Strategic shrinkage. The buzz on the margins of Chatham House’s London Conference had it that David Cameron has banned any mention of the phrase in Whitehall. Anyone caught so much as whispering the two words, the Prime Minister reportedly told a recent meeting of the National Security Council, could expect ‘the Kim Jong Un treatment’. The North Korean leader has devised some particularly brutal ways of punishing dissent.
You can see why Cameron might be rattled. The big topics of this, the second London Conference, were clashes between established and rising powers, the shortage of international public goods, resource scarcity, and the links between economic integration and populist nationalism. But the background hum of concern about Britain’s apparent retreat from a more perilous global environment was unmistakable.

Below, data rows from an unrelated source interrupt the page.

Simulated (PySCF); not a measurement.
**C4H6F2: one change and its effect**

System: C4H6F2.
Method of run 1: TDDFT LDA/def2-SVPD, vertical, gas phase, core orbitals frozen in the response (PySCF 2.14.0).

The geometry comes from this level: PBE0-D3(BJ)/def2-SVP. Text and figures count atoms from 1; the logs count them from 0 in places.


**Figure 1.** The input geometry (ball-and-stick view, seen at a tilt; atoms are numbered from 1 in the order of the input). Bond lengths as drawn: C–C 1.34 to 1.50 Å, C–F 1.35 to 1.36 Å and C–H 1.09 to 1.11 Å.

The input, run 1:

The prospect of deeper defence cuts and the looming European Union referendum fight have persuaded friends and allies that Britain is stepping back from its international responsibilities. Cameron has ducked out of a role in Ukraine and Britain’s contribution to the fight against Islamic State in Iraq is modest. Washington no longer makes any secret of its fear that Britain risks making itself irrelevant on its own continent while losing the political will and the capacity to act globally.
Philip Hammond, Foreign Secretary, was clearly conscious of this mood. In his opening conversation with Robin Niblett, Chatham House Director, he was keen to shed the reflex Euroscepticism that was once a trademark. The referendum on EU membership, he said, should be seen as an opportunity rather than a distraction – a chance to put to rest the debilitating arguments of the past couple of decades. He dared to mention ‘shrinkage’, but without the ‘strategic’ and then only to dismiss the idea. As for defence spending, he advised we should not rush to judgment. Sharp minds saw a hint that Cameron might yet blunt the Treasury axe by insisting the government sticks to the 2 per cent NATO target for defence spending.
Listening to the panel discussions it was hard to see how any British government could judge this the right time for retrenchment. The world is in the midst of its greatest upheaval for a couple of centuries. The post-1945 order is passing and no one is quite sure what, if anything, will replace it. Can the present system, as India’s Shashi Tharoor suggested, be recast to include the new powers? Or should we expect a patchwork of overlapping, plurilateral networks to replace one-size-fits-all multilateralism? Has China made a decisive break with the Asian Infrastructure Investment Bank or, as Ambassador Wu Jianmin insisted, is Beijing simply building on the existing order? To make things more complicated I detected broad agreement that the governments trying to make sense of the new international landscape have themselves shed significant power to non-state actors ranging from multinational corporations to confessional movements, NGOs and, on the dark side, international criminals and terror groups.
If there is a constant in this global kaleidoscope, it is that moments of great change are also ones of unavoidable instability. The economic integration that has promoted global prosperity has also become a driver of insecurity. Global supply chains have little respect for national employment patterns and social norms. Hence the rise of nationalism in Europe which, in the words of Pascal Lamy, a former head of the World Trade Organization, has always looked to ‘foreigners’ as the source of economic misery.
As for collisions between states – and there was plenty of discussion of Russian intervention in Ukraine and the stand-off between China and its neighbours in the East and South China seas – the mood of the conference was that the priority was to establish predictability and trust in international relations. Margaret MacMillan, the historian, provided a reminder that wars are often the consequence of miscalculation.
It was not all gloom. Lamy spoke eloquently about the way trade liberalization has lifted the life chances of the billions once stranded in poverty. The best way to promote growth in, say, Africa is to unify norms and standards so that a flower grower in East Africa can sell on the same terms to Europe, the US and Japan. Trade tariffs are down to 5 per cent and the same approach should be taken to unifying global rules and regulations.
The last word, though, should probably go to MacMillan. There was nothing inevitable about war between rising and established states, she said, but the same might also be said of world peace. If there was a lesson to be drawn from history it is about the dangers of complacency.